Teaching AI Where to Put the Text

The Problem with Fixed Positions

Put text in the top-left corner and you cover someone's face. Put it at the bottom and you obscure the product. Center it and it clashes with the busiest part of the image. When you're generating hundreds of Instagram posts with AI-created backgrounds, every image is different — and a fixed text position fails on at least a third of them.

We tried the obvious solution first: always place text at the bottom-left with a dark background panel. It worked better than random placement, but it still produced awkward results. A beach sunset with all its drama at the bottom horizon would get covered. A product flat-lay with items in the lower-left would have text competing with the subject.

Reading the Image Before Writing On It

The insight was simple: before placing text, ask the image where it has room. Not with another AI model call — that would add cost and latency. Instead, we use basic image statistics that any image processing library can compute in milliseconds.

The idea borrows from photography composition. Photographers naturally place text in areas with low visual detail — solid color regions, smooth gradients, soft bokeh backgrounds. These areas have low variance in their pixel values. A busy, detailed region has high variance — lots of different colors and edges packed together.

We test five candidate positions on every image: bottom-left, bottom-center, top-left, top-center, and center. For each position, we extract the rectangular region where text would be placed and compute the standard deviation of color values across all three color channels. The position with the lowest combined standard deviation wins — it's the calmest, most uniform area, and therefore the best place for readable text.

A Slight Bias Toward Natural

Pure statistical optimization would sometimes choose the top of the image, which looks unnatural for Instagram content. Viewers expect captions and overlay text toward the bottom — it's where Instagram's own UI places text, and it's where the eye naturally finishes scanning an image.

So we added a subtle bias: bottom positions get a small bonus in the scoring. It's not enough to override a genuinely better region at the top, but when two positions are close in score, bottom wins. The result feels intentional rather than algorithmic.

Contrast That Adapts

Finding the right position is only half the problem. The text also needs to be readable against whatever colors are in that region. A white caption on a bright sky is invisible. Dark text on a shadowy background disappears.

After choosing the position, we sample the average brightness of that specific region. If the background is light, we render dark text with a subtle light stroke. If it's dark, we flip to white text with a dark stroke. The stroke itself uses a two-pass rendering technique — the outline is drawn first with rounded joins for smoothness, then the fill is drawn on top for crisp edges.
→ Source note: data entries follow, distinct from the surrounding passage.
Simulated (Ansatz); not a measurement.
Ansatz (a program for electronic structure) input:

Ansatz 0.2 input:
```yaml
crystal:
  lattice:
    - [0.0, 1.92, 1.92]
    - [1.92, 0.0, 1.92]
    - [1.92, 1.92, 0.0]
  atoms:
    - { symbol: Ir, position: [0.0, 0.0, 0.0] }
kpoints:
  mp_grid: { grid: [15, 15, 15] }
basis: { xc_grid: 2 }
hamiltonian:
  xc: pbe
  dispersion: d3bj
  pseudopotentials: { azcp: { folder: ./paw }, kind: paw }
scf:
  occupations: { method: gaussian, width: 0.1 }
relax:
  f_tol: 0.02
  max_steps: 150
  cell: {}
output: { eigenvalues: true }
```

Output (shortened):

For cases where even adaptive color isn't enough — highly varied backgrounds with both light and dark patches — we fall back to a semi-transparent dark panel behind the text. This guarantees readability on literally any image, while still looking cleaner than a solid black bar.

Why Not Use an AI Vision Model?

We considered it. Send each image to a vision model, ask it to identify the best text region, and use those coordinates. It would probably work well, but the economics don't make sense at scale. Each vision call costs five to twenty times more than the statistical approach, adds hundreds of milliseconds of latency, and requires a network round-trip that can fail.

The statistical method runs locally, takes under fifty milliseconds, never fails, and produces results that are good enough for ninety-five percent of images. For the remaining five percent, the background panel fallback catches them. Perfect is the enemy of shipped.

The Compound Effect

This matters more than it seems. When a brand reviews their generated content calendar and every single post has clean, readable text that doesn't cover the subject — they trust the system. When one post has invisible text and another has text over a face, they question everything.

Visual consistency is trust. And trust is what makes someone approve a post for publishing rather than requesting a manual revision. Every avoided revision is time saved for the business owner and compute saved for us. A fifty-millisecond image analysis step pays for itself many times over.